Stocks may be expensive now, and the temptation is to buy before they get even more expensive. Why patience makes the brokerage account golden.
Tom Konrad, Ph.D., CFA
On Friday, I started a series on stocks I’d like to buy when they are cheaper. The first was on clean or efficient transport stocks which will benefit from both Climate Change regulation and high oil prices due to Peak Oil. Before I continue on with my Clean Energy Shopping List series, I think it’s worth talking about the underlying strategy, since it can be counter-intuitive, and I expect that many readers may have some objections. So here’s a FAQ about my strategy.
Q: Most people think that the stimulus will work and the economy is getting back on track. Why should I trust your judgment that this is a bear market rally?
Market prognosticators are notoriously bad at predicting the markets. This is not surprising, since part of what causes high levels of stock market valuation is lots of people buying because they think the market will continue to go up. I tend to think of what "most people" think as a contrarian indicator.
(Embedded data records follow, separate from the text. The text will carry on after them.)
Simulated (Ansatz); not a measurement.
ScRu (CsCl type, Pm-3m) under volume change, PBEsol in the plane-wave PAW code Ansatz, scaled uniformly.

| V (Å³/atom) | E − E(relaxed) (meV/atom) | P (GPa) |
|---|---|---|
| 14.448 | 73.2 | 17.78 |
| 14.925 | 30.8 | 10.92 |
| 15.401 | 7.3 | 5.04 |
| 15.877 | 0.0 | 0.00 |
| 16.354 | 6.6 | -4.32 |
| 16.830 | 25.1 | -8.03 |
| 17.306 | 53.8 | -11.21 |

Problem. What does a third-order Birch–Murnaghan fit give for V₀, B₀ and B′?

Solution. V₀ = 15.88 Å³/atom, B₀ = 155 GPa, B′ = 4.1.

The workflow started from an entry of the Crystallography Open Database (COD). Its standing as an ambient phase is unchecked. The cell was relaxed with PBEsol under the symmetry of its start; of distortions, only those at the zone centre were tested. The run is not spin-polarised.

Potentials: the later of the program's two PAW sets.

That’s not to say I’m right with any certainty, but I have reasons. Right now both the consumer and companies are tightening their belts. Although the stimulus package may boost Clean Energy, for the overall economy, I feel it’s likely only to lessen the blow. Companies are looking to raise money through IPOs and share offerings, while the US personal savings rate has increased substantially. Meanwhile, governments are issuing unprecedented amounts of debt to pay for stimulus packages and recession induced budget deficits.
With consumers paying down debt and the government and companies soaking up cash, where is all the new money going to come from to buy stocks and keep driving them up?
Q: What if I miss out on a big bull run? I need to make back my losses from 2008 in order to retire/send my kids to college/take that vacation.
The stock market does not take your needs and wants into account. The market is decidedly not fair, and if you make investment decisions based on your needs, you clearly are not paying attention to the true forces that guide the market. After 2008, unprecedented numbers of retired people are going back to work because they can no longer afford to be retired. Do you think the market paid any attention to their needs? Do you think that it is going to pay any attention to yours?
The only one looking out for your needs is you. Not your mutual fund manager, not Jim Cramer, and quite possibly not your financial advisor. Looking out for your own needs involves making hard decisions, getting some exercise when you’d rather be eating pork rinds on the couch with your DVR.
Q: I’ve heard that it makes no sense to time the market, because nearly all the market gains come from just a few short periods. If I miss those periods, I miss out on all the gains.
See the question above… thinking only about what you’re missing out on is a sure way to get into trouble. Stop an consider what might be gained by missing out on the worst periods. Consider this chart of the percentage annual returns from 1825-2008. The six highest returns were all in the 60% range, meaning that if you’d missed those six years, you would have less than 1/16 as much money as someone who had stayed in the market for the whole period. However, the six lowest returns are two -50% returns, one -40% return, and three -30% returns. If you’d missed those worst years, you’d have twenty times as much money than you’d have had if you had stayed in the market for the whole period.
We have to assume that we don’t have perfect foresight, but even if we miss as many good years as we miss bad years, we still come out ahead. If we miss both the best and worst year over the period, we end up up 25% over where we’d otherwise have been. If we miss three each of such good and bad years, we end up 62%, if we miss all six of each, we end up up 15%. In other words, the bad years are a lot worse than the good years are good, and we only have to miss the extremes to come out ahead. If we’re even slightly better than that, i.e. missing five good years for every six bad ones, the potential gains are enormous. The same will hold true for potential monthly, or daily returns, since most of us are not investing to a 200 year time horizon, but a 200 month (12 year) time horizon is something we might be thinking about.
These returns are more impressive when you consider that the average annual return for the period was significantly positive: Skipping any 12 random years would ordinarily produce worse, not better, returns. Also, when not in the market, you could place your money in short term treasury bills or a money market fund, and have earned interest, which would also add up over twelve skipped years.
In other words, if the market is likely to be unstable, it makes sense to get out, even if that means you might miss a big rally.
DISCLAIMER: The information and trades provided here and in the comments are for informational purposes only and are not a solicitation to buy or sell any of these securities. Investing involves substantial risk and you should evaluate your own risk levels before you make any investment. Past results are not an indication of future performance. Please take the time to read the full disclaimer here.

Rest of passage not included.